Perhaps I may just say a few words about readmission agreements. These are negotiated between the EU and third countries to facilitate the return to their country of origin persons who are illegal immigrants. The UK Government have not participated in all such agreements, and it is the recommendation of the committee, ably reinforced by the noble Lord, Lord Hannay, that the UK will opt in to as many of these as possible at a later stage. The opt-in with Turkey is particularly important, and it is seriously to be hoped that the current unrest in Turkey will not prejudice the effectiveness of the EU’s current relations with Turkey regarding migration.
The island geographies of the United Kingdom and Ireland put them apart from mainland Europe, and their absence from the Schengen agreement reflects this—a point made by my noble friend Lord Teverson. However, we must not lose sight of the important common practical benefits that we enjoy through membership of the EU, and here I particularly mention those relating to law and order. The European arrest warrant and Europol have produced results which I suggest to your Lordships are not fully appreciated in this country, particularly by those advocating unconditional withdrawal from the European Union.
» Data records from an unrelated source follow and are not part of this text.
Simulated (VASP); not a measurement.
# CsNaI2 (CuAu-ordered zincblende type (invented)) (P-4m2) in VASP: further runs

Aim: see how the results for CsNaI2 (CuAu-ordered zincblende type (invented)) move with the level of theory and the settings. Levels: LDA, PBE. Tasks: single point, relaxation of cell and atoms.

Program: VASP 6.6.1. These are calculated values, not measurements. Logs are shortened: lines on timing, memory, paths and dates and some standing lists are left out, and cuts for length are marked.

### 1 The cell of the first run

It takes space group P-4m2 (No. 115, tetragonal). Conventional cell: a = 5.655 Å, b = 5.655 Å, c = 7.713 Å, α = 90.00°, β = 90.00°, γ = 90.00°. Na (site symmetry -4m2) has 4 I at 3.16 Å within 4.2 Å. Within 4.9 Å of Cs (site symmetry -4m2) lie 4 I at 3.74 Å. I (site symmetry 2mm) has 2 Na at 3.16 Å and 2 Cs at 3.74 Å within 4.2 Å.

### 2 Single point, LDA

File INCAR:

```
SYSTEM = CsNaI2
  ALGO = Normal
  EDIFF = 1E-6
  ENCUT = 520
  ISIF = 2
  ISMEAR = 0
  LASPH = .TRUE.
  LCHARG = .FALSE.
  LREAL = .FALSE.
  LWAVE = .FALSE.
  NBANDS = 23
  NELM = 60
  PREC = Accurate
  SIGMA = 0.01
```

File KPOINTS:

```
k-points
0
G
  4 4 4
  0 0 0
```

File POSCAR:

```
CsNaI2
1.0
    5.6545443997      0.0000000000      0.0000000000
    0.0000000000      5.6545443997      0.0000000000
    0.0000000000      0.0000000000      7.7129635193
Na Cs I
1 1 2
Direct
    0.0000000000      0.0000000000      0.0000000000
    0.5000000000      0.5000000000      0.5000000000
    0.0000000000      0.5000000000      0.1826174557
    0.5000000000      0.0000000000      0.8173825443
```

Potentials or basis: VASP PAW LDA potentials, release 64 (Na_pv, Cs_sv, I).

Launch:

Europol’s database is of huge benefit in fighting international crime, while under the European arrest warrant the speed with which international criminals can now be arrested and extradited is also of great benefit to this country. I shall give two examples. It took 10 years to extradite from the United Kingdom a man wanted by French police in connection with the Paris metro bombings, while in the past few weeks Andrew Moran, a notorious escapee from justice in the UK, was arrested in Spain, immediate extradition proceedings were instituted, and the extradition has been postponed only because Moran faces criminal charges in Spain. Therefore, these aspects of law and order are of huge value to the United Kingdom. I understand that both are subject to negotiation between the Commission and member states. Your Lordships may be aware that Sub-Committee F is currently engaged in examining the implications of the opt-out provisions available to the UK under the treaty of Lisbon. Therefore, and I would welcome the Minister’s assurance of the absolute need to keep the law and order provisions under the Lisbon treaty, in so far as they affect the United Kingdom, substantially in their present form.
Much has been said about student visas and I would just add a point about the competitiveness of higher education in the UK. It is faced by increasing competition not only from English-speaking third countries, such as Australia, New Zealand, Canada and the United States, but from other EU member states, where an increasing number of universities are offering courses in English at prices significantly undercutting their counterparts in the UK. I should not like to give the impression that on reading the excellent report from Universities UK one should go straight to the visuals, but there is a significant graph produced by ICEF in that document which shows that, in a survey by ICEF education agents rating countries as attractive, in 2008 the UK was top at 71%, followed by the United States at 68%. By 2012, only four years later, these percentages were 73% for the United States and 64% for the United Kingdom, with Canada, incidentally, showing the fastest growth, from 49% to a position exactly matching the UK’s of 64%.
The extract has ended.